Russia continues to reinforce Donbas border

Russian border guards are placing barbed-wire barriers and digging anti-tank ditches on the border with the so-called Luhansk and Donetsk People’s Republics (LPR and DPR), Alexander Belokobylsky wrote in an article for Radio Liberty.

There is evidence for this in stories on YouTube and in satellite images from Google. Russia’s border construction process can also be monitored using information from the country’s state purchases website.

The official explanation is the fight against smuggling.

 The anti-transport ditches appeared along many sections of Russia’s border with the separatist-controlled Donbas territories. The fortifications can be seen on satellite images in Google Maps.

“The ditches lie in places where there are no natural barriers to vehicle movement – plantations, beams, forests, ponds, rivers. Close to settlements there are generally no ditches, since the border cannot be crossed in secret there. Furthermore, part of the state border line passes between the fields of Ukrainian and Russian villages, and intersects forest belts. And ditches are usually dug in such belts in order to prevent vehicles from crossing on dirt roads,” the article states.

Google Earth can help determine when the ditches appeared, since it contains a timeline instrument, which can be used to view the past of a territory that interests us, the journalist noted.

As historical satellite images show, a certain number of the ditches on the border are from pre-war times. However, it is significant that these barriers have been maintained “in working condition”, and are not allowed to become overgrown or to disappear. Both those in Russian territory and those in the areas of Ukrainian territory controlled by the Russian-controlled LPR and DPR occupation administrations have been dug again, the article notes.

Shcherbak (Donetsk province) lay on the border between Ukraine and Russia in 2013 and 2016.

However, there are also ditches which have appeared under the occupation. In several cases, old barriers have been improved or added to with new ditches by the FSB’s border service (or the “border guards of the ministries of state security” of the L/DPR, which are also supervised by Russia’s FSB).

Information from the official website of the Unified Information System in the Field of Purchases demonstrates that work to reinforce the border has continued this year too.

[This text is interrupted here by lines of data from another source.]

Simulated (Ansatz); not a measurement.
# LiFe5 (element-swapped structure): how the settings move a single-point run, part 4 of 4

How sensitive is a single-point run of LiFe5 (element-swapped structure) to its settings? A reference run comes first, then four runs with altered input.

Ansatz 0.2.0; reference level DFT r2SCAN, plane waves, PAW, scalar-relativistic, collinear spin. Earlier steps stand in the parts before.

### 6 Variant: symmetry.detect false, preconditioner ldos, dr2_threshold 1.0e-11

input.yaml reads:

Notably, a tender to the amount of 3,228,876 rubles ($51,500 USD) for barbed wire was announced in March. In 2017, border control purchased barbed wire at 87,000 rubles ($1388 USD) per ton, which means that this year it has acquired roughly 36 tons. A kilogram of it spans 10 meters, so that equates to 360 kilometers of barbs, the journalist writes.

In March and April, tenders of more than 1.8 million rubles were also held for collapsible fences.

“This could really be for the fight against smuggling. In the temporarily occupied Donbas territories, an effective monopoly on power belongs to the law enforcement officers who work under the supervision of Russia’s FSB. Accordingly, the FSB also controls the consumer goods market, and consequently any smuggling is a direct loss for the Russian intelligence agents. However, there is also another reason for tightening control on the border with the Donbas. Russia needs to keep to a minimum the likelihood of weapons and ammunition previously brought in from Russia coming back in the opposite direction in an uncontrolled manner,” the journalist believes.